Sunday, January 13, 2013

"What Makes You Tick?"


It all started back in early July of 2007, when a friend of the family (now my brother-in-law) asked me, “What makes you tick?” Not being one to think very hard, I gave what I like to call “textbook answers”: things people have told me and others about myself. I said, “Books make me tick, and nature makes me tick.” True enough, but deep down, I felt incomplete in saying that I had claimed such material things as the essence of my being. For the next thirty hours, the question nagged me. “What makes me tick? I know it’s not books or nature, so in essence I all but lied to my friend, but if not those, what? Why am I drawn to not just a specific book, but many kinds? Why does nature draw me, and not specifically sunshine, rain, lush forests or bare deserts? What about those things captivates me? Is there something in common between those two?” The question had been asked about 6:30 pm on Saturday. Exactly thirty hours later—12:30 am Monday morning—I had my answer.

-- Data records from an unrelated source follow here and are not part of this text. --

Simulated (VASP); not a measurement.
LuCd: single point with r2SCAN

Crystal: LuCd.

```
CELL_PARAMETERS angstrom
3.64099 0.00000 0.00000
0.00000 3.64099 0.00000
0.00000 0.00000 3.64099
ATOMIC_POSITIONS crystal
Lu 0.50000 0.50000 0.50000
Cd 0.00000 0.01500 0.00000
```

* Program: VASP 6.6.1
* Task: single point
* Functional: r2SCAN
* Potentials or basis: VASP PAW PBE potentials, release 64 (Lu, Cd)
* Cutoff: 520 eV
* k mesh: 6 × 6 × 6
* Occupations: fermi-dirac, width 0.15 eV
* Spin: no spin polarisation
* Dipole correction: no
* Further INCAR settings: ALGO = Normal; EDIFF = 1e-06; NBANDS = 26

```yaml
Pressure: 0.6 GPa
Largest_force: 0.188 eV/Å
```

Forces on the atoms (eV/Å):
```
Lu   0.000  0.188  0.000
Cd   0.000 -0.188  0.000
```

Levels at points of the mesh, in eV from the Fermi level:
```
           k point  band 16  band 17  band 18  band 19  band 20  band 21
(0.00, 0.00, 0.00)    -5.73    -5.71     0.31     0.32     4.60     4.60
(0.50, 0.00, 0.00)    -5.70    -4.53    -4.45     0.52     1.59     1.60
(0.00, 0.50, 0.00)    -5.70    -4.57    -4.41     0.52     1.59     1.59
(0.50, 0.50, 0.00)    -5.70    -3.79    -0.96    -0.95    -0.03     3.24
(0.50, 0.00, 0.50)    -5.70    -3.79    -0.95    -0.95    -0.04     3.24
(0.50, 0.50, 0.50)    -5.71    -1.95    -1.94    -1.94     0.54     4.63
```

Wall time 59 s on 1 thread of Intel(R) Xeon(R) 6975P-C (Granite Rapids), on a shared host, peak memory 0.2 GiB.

            Creativity: the art of making everything basically the same, but minutely different. The art of taking the same old, and making it brand new. The art of introducing an old concept without ever letting on that your audience has seen it before. This is what I was; this made me tick, drew me to certain kinds of music, types of literature, and all of nature, because God is an immensely creative God, and in all the world, there is no other living tree, growing wild, that is exactly a clone of the one that could very well be in your backyard. Cloning is a man-made concept, not God’s idea. God doesn’t clone. He makes it new, fresh, and unique. The best man can do is repeat the same thing over and over, doing it exactly the same every time, as evidence in the popular music in this present day and age. It all sounds the same: loud, obnoxious, and repetitive. God can do the “same thing,” but different every single time; and He can do it all out of absolutely nothing.

I love that; I love God.

            Nature is one of the creative things I love. It is a big part of my world; it is my world. The uniqueness in all the trillions of gazillions of trees in the world, even every different animal; this is what intrigues me. The way we can line up everything and nothing will be exactly, perfectly, 100% like its neighbor, yet everything ties together, even just a little bit; I like that. I also like the size of my world: from the vastness of the universe to the size of the wavelengths of which atoms are comprised. It is so breathtaking to me to stand on a mountainside, or in a tall building, or lean against the window in an airplane and just see as far as my eyes will go. To watch the mountains and the trees and the ravines slip by as I pass them. I love traveling for this reason: every split second, there’s something new, even at a stop light in the middle of town. Even if my car isn’t moving, there are the pedestrians, and other traffic, and the pigeons, and the strays, etc. It is so magnificently glorious.

            A second thing I love: books. Books are like . . . I don’t know. Verbage, words, literature, grammar, vocabulary, spelling, all of these are my strongest points in academics. If I lost any one of my major senses, I don’t know what I would do. At least with sight I could still make myself understood through words, but not being able to hear, or speak, or sing, now, that would kill. As I study the fundamentals and elements of literature, I can appreciate it so much more. Good books are still good, but now I know why I liked them. I am drawn to the creative ways authors make their points. When I read fantasy books, I enjoy them not just for their content, but for the quality of the workmanship. Sure, you can state it the way we’ve all heard it, but what if you chose to come at it from a totally different, totally untried and unexpected angle? It’s still the same truth, just . . . different. That is so totally cool, man.

            Here is why it would be hard to live life without ears: I love music. I love fiddle music and Celtic music for the same reason I love books: the different angles. Sure, we’re in a certain key, but within each key there are myriad modes, tones, and related keys. Fiddle players know their way around these different aspects, therefore they can “tweak” it, play with it, and throw you the same key in forty different angles. It’s all the same key, just . . . different. I love symphony music for the same reason I love nature: the pure grandeur of it all! It is fantastic to be in the top row of the balcony, and the sound just envelopes me, and carries me away to the splendor of mountain ranges, or shady glens, or mighty waterfalls, or quiet streams. All the different parts, brought together into one glorious symphony. Wicked awesome? Oh yeah.